The $2.3 billion technological marvel, the Las Vegas Sphere, opened Friday, 29 September 2023. It’s 112 meters (m) (366 ft) high and 157 m (516 ft) wide at its broadest point. It’s the largest spherical building in the world at 81,300 m2 (875,000 ft2). It includes seating for 18,600 people, and all seats have high-speed internet access. Haptic technology is incorporated into 10,000 of the venue’s seats.
This initial FAQ begins with a look at the magnitude of the Sphere and considers some of the mathematical tools used to produce massive immersive environments. Other FAQs in the series look at the wide range of advanced technologies needed to create the Sphere, including the 16K immersive display, infrasonics, haptics and 4D effects, spatial audio, and how the content is created.

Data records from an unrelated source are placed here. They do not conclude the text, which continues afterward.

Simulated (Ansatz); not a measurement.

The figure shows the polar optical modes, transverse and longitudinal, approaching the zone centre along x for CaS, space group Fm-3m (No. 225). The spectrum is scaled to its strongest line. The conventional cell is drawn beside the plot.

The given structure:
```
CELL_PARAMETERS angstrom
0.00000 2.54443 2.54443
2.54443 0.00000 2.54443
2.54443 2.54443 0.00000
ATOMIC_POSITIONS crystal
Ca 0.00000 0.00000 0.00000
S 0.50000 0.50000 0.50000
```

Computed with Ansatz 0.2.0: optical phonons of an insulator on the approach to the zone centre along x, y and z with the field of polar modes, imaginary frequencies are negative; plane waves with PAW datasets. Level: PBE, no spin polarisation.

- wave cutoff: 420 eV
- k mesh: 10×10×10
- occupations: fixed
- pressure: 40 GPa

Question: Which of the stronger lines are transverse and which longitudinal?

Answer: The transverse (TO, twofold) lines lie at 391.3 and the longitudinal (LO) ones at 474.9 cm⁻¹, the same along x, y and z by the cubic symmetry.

The Sphere’s interior has a 15,000 m2 (160,000 ft2, 4 acre) 16K resolution wraparound LED screen with over 170 million pixels. It’s claimed to be the world’s largest and highest-resolution LED screen. The exterior has 54,000 m2 (580,000 ft2, 13 acres) of additional LED display space (Figure 1).
The Sphere features a spatial audio system using beamforming and wave field synthesis technologies. The sound system includes 1,600 speaker arrays installed behind the LED panels, along with 300 mobile modules with 167,000 speaker drivers controlled by a massive computer-controlled concert-grade audio system. With that many speakers, individual beams of sound can be directed to multiple locations in the venue simultaneously. The sound system also can deliver sound through the floorboards. In addition to haptics, 4D features (additional sensory inputs), including scent and wind, can be used.
The Sphere website lists two dozen mathematical elements that helped inform and guide the design process for the immersive audio, video, haptic, and 4D effects. The following are a few examples:
Wave field synthesis and Huygens-Fresnel
Wave field synthesis (WFS) is a key technology used to deliver an optimal audio experience to the entire audience in the Sphere. With a conventional loudspeaker system, even with surround sound, optimal sound quality is limited to specific groups of seats, the so-called sweet spot. WFS can deliver lifelike immersive sounds across the entire audience; every audience member gets a tremendous audio experience regardless of where they are sitting.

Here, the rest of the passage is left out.